Again, if others want to pursue this, I think a new topic (thread) here in our Discourse / community forum is a good direction to take it in as a next step. I remain listening, both here and whereever this discussion may go, as I do have a great deal of passion to see OSM improve along these lines. But I don’t know how to go about it, except to offer a spirit of helpfulness and future contribution as a listening member and my longer-term perspective in the project. Thank you for your kind response.

KoiAndBlueBird · January 3, 2024, 1:50am

Apart from being sensible and intelligent, it was a very welcome change from the general tone of this discussion.

Sounds good. On which board should we post it? Would you be willing to do a small write-up? Is there anything to discuss beforehand? I think that the scope should be thought out.

Speaking of others, please, chime in (if you like)!

If I am being overly pushy here, please tell me and I’ll stop. Your text was actually so motivating to me that I want to start with the process; even though it will be a long way and depends heavily on others.

stevea · January 3, 2024, 1:57am

I’ll ask you to continue to show initiative yourself, as I think you’re doing great so far. You are welcome to copy-paste any or all of my post, quoting it, linking it, et cetera. While it is several paragraphs, I tried to make it as concise as possible (though the iceberg is indeed quite large), to provide a possible “jumping-off point,” and it appears that’s what you are proposing to do. I am encouraging you, or anyone else, to do so.

You might start a thread in the General talk Category titled something like “Longer-term suggestions for difficult tag disambiguation, possibly a formal versioning process” and introduce a pointer back to this topic’s posts right here. I am not performing some sort of “hit and run” here, “fleeing the scene,” rather, I am encouraging more support for these ideas to come forth and hopefully flourish. I’ve gotten the ball rolling, it would be good for others to throw some shoulder into this, as I don’t want to be a single point of contact for what is clearly a widely-shared set of ideas that seem to resonate with a good-sized segment of our community. Let’s let this continue to unfold, so far so good.

Sticking to landuse / landcover, in particular the seemingly intractable problem of wood vs. forest, is a good place to start. (1A, 1B, “landcover as a general problem to solve with a worldwide solution…” are components of this — icebergs are big).

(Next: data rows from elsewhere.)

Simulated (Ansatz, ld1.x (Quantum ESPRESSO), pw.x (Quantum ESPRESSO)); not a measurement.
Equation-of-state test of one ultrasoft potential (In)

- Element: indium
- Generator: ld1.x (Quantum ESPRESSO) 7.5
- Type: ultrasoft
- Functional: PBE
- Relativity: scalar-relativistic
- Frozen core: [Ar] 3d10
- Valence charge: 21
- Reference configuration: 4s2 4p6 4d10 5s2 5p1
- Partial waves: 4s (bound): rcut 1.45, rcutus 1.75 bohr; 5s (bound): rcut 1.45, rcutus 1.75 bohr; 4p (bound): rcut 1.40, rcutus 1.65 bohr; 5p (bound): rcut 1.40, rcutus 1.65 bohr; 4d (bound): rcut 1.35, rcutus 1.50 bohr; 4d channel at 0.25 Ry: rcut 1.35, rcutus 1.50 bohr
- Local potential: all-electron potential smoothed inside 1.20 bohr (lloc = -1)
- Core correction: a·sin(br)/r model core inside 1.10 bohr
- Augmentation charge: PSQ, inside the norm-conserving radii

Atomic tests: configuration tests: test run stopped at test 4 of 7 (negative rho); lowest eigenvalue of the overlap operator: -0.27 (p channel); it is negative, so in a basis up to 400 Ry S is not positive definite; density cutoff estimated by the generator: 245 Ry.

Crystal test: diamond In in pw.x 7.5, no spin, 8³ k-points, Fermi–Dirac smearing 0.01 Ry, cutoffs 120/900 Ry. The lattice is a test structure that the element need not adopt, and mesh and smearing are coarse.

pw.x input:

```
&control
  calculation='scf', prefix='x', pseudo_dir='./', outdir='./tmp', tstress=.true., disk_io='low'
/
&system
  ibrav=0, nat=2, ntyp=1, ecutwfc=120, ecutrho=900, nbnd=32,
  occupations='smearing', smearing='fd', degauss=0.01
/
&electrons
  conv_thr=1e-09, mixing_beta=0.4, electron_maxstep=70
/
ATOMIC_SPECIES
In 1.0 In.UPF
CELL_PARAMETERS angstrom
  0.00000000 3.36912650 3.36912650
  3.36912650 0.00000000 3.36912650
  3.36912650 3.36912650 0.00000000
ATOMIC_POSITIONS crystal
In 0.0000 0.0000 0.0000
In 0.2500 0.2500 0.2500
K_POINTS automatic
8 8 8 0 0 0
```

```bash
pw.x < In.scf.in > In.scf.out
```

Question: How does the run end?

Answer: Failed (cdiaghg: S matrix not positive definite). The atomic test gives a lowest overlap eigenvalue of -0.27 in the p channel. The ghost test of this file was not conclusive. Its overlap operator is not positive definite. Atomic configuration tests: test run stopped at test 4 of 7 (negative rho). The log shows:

KoiAndBlueBird · January 3, 2024, 2:12am

I think I understand. I’ll be waiting and letting our conversation stir a bit here before making the new post. As you can imagine, I am not super keen on doing this “alone”. More voices, different voices, critical voices are needed here.

What we need is not rush, it is dedication and commitment. Indeed:

pnorman · January 5, 2024, 6:50am

It’s not the mappers who bear the cost of tagging changes, it’s data consumers. It’s very easy for mappers - they just update their editor, since most people don’t work with raw tags.

Most tagging changes so far involve tags not used by any data consumers or seldom used ones. Some tagging changes involve data consumers noticing flaws in the model.

With the features involved, virtually every rendered map using OSM data will be changed, many analytic uses, and pretty much every use I can think of except routing will be changed. And by changed, I mean broken in most cases.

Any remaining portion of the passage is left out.